"KEEP BUSTIN'."

Triple 9

tn_triple9TRIPLE 9 – being from John Hillcoat, the director of THE PROPOSITION, THE ROAD and LAWLESS – is a cops ‘n robbers movie where the dirty details of the setting, the eccentric character and actor moments, and the suffocating cloud of near-hopelessness in mood and content are given a little more energy than narrative. Even so, it is fairly effective as a heist/suspense thriller and is handily pushed over the finish line by its A+ cast who all came excited to play in this heightened world of crooked Atlanta cops and mercenaries forced by Russian-Jewish gangsters to try to steal from the Department of Homeland Security. The specifics are all odd enough to make police corruption stories seem fresh.

The movie opens with a carload of sweaty, dangerous men discussing and then launching into a credits-sequence daylight bank robbery. It’s only after their messy escape (which includes a van driving fast through traffic while filled with red dye pack smoke and machine guns fired on gridlocked civilians) that we see the badges come out and realize that most of these guys are cops. (Others, we hear later, are “special ops guys” turned private security contractors.) They actually change out of their stained clothes and go straight to work. That’s a long day! I bet they smell pretty ripe, too.

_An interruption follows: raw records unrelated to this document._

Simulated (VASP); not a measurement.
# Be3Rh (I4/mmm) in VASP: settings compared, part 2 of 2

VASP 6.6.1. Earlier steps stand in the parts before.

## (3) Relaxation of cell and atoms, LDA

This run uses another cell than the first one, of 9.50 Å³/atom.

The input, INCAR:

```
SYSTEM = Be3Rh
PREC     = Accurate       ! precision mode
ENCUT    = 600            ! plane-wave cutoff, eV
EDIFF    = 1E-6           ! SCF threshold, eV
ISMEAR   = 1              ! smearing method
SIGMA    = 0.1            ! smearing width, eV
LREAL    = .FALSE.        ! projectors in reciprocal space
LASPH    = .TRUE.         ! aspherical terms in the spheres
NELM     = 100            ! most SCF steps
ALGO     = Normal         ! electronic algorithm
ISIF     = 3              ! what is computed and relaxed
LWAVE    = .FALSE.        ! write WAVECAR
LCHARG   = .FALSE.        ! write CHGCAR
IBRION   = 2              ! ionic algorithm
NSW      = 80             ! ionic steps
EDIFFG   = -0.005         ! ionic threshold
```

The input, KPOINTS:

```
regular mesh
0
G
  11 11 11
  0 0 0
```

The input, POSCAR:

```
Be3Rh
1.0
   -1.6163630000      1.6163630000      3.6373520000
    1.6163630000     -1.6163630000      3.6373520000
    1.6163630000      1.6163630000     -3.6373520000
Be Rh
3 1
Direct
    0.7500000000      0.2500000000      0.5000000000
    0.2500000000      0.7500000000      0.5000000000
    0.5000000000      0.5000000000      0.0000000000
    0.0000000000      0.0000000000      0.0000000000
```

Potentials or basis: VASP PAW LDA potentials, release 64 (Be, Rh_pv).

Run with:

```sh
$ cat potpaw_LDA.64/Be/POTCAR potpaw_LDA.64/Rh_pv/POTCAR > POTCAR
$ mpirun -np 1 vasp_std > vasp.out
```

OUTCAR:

The score by Atticus Ross and friends provides a constant low grade electronic pulse to keep you nervous until the next burst of professional mayhem depicted with Michael Mann-like matter-of-factness. Professionals in the violence industry ply their trade with practiced precision – get on the ground there, look at these photos of your family, shoot that guy – that sometimes goes off the trail into messy chaos. That’s just how it goes sometimes. Most of the time, it’s clear, they know exactly what they’re doing as they burn their getaway car or detonate a bomb in the bank. To them it’s just a flash inside some windows that they see from a distance, accompanied by a muffled popping sound.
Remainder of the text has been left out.